(CBS) Bob Schieffer, interim anchor of The CBS Evening
News, is broadcast journalism's most experienced Washington reporter. He also
serves as anchor and moderator of Face The Nation, CBS News - Sunday public
affairs broadcast.
Schieffer has covered Washington for CBS News for more than 30 years and is
one of the few broadcast or print journalists to have covered all four major
beats in the nation's capital -- the White House, the Pentagon, the State
Department and Capitol Hill. He has been chief Washington correspondent since
1982 and congressional correspondent since 1989 and has covered every
presidential campaign and been a floor reporter at all of the Democratic and
Republican National Conventions since 1972. He began anchoring Face The Nation
in May 1991.
Schieffer is a member of the Broadcasting/Cable Hall of Fame and is the
recipient of the 2003 Paul White Award, presented by the Radio-Television News
Directors Association. The award recognizes an individual's lifetime
contribution to electronic journalism. Past CBS recipients include Edward R.

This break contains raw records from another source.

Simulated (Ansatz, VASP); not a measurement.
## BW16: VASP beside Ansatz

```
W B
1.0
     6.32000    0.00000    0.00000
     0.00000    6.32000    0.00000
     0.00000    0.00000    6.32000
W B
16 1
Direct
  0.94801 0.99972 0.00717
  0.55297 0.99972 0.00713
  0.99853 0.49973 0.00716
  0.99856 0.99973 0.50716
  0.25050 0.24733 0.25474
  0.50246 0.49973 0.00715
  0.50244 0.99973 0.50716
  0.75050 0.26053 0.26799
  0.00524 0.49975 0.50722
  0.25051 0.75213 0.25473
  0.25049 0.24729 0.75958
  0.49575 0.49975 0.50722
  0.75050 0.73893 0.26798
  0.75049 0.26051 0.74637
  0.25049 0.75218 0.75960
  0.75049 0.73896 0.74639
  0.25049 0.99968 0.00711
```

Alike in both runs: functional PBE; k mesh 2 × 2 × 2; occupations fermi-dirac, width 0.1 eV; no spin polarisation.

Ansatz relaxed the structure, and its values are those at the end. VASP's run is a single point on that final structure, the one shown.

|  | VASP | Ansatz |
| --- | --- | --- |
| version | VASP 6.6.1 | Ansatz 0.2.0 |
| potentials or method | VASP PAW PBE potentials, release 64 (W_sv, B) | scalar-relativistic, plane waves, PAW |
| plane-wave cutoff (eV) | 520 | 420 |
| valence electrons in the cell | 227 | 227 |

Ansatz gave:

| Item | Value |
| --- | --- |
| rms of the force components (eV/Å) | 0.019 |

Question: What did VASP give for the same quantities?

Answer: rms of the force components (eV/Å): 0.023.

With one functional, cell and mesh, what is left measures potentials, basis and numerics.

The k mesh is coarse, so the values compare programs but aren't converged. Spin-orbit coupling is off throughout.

Murrow ('64), Morley Safer ('66), Walter Cronkite ('70, '81), Don Hewitt ('87),
Mike Wallace ('91), Charles Kuralt ('94), Dan Rather ('97) and Ed Bradley
(2000).
He has won many other broadcast journalism awards, including six Emmy Awards
and two Sigma Delta Chi Awards. Schieffer is the 2004 recipient of the
International Radio and Television Society Foundation Award and the American
News Women's Club Helen Thomas Award for Excellence in Journalism. In 2002, he
was chosen as Broadcaster of the Year by the National Press Foundation. He has
been a principal anchor for CBS News since 1973, when he was named anchor of
the CBS Sunday Night News.
In August 1996, Schieffer stepped down as anchor of the Saturday edition of
the CBS Evening News, a post he held for 20 years. He and his colleague, Dan
Rather, stand as the only two 20-year anchors of a regularly scheduled network
news broadcast.
Schieffer joined CBS News in 1969 and, after a brief stint as a general
assignment reporter, was named Pentagon correspondent, a post he held for four
years.
Before joining CBS News, he was a reporter at the Fort Worth Star-Telegram
and, in 1965, became the first reporter from a Texas newspaper to report from
Vietnam. Schieffer later became news anchor at WBAP-TV Dallas/Fort Worth, a
post that eventually led to his joining CBS News.
He is the author of "Face The Nation: My Favorite Stories from the First 50
Years of the Award-winning News Broadcast," as well as the 2003 The New York
Times bestseller, "This Just In: What I Couldn't Tell You On TV" and "Acting
President," published in 1989.
Schieffer was born in Austin, Texas. He and his wife reside in Washington,
D.C. They have two daughters and twin granddaughters.